Email analytics data pipeline: from webhook to dashboard
Your ESP fires webhooks for every event: deliveries, opens, clicks, bounces, unsubscribes. Thousands per minute. Most teams dump them into PostgreSQL and then complain about a slow dashboard. The dashboard is not the problem. The architecture is. This article walks through a concrete pipeline design that handles millions of events and returns charts in milliseconds.
Overall architecture: four components
The pipeline has four stages. Each one does a single job, so you can swap any stage without breaking the others.
1. Webhook receiver. Accepts HTTP POST requests from your ESP (SendGrid, Mailgun, Postmark, Amazon SES). Validates the signature, normalizes the event format, and publishes to a queue.
2. Message queue. Kafka, RabbitMQ, or Redis Streams. A buffer between ingestion and processing. If ClickHouse goes down for a moment, events are not lost.
3. ETL layer. Reads events from the queue, enriches them (attaches campaign_id, resolves geo from IP, computes time-to-open), and batch-inserts into storage.

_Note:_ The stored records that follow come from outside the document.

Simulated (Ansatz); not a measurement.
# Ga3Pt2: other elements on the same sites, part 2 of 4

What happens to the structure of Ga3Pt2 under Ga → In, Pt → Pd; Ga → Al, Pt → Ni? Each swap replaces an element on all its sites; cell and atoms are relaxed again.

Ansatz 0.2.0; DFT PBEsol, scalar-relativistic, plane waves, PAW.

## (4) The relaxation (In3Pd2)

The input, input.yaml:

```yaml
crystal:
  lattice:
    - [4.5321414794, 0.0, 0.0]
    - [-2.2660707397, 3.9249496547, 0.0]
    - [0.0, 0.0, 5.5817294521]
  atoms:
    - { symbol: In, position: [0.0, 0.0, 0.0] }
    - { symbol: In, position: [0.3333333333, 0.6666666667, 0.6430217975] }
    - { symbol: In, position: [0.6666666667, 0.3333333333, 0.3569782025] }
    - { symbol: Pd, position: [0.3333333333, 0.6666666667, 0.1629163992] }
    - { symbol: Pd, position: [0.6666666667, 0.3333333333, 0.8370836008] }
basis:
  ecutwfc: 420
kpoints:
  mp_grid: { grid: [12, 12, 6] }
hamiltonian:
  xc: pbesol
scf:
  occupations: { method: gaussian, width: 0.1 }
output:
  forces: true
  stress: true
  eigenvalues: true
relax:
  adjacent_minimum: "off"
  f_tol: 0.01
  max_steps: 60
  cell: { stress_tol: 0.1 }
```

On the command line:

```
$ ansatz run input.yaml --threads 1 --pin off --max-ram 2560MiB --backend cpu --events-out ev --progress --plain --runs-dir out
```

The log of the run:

4. Storage and visualization. ClickHouse for analytical queries, Grafana for dashboards. Alternatives exist: BigQuery + Looker Studio, or TimescaleDB + Metabase. But for the combination of speed, cost, and flexibility, ClickHouse + Grafana wins at most data volumes.
ESP (SendGrid / Mailgun / SES)
│
▼ HTTP POST (webhook)
┌──────────────────┐
│ Webhook Receiver │ ← signature validation, normalization
└──────┬───────────┘
│
▼ publish
┌──────────────────┐
│ Kafka / Redis │ ← buffer, delivery guarantee
└──────┬───────────┘
│
▼ consume + transform
┌──────────────────┐
│ ETL Worker │ ← enrichment, batch insert
└──────┬───────────┘
│
▼ INSERT batch
┌──────────────────┐
│ ClickHouse │ ← columnar storage
└──────┬───────────┘
│
▼ SQL
┌──────────────────┐
│ Grafana │ ← dashboards, alerts
└──────────────────┘Let's go through each component with code.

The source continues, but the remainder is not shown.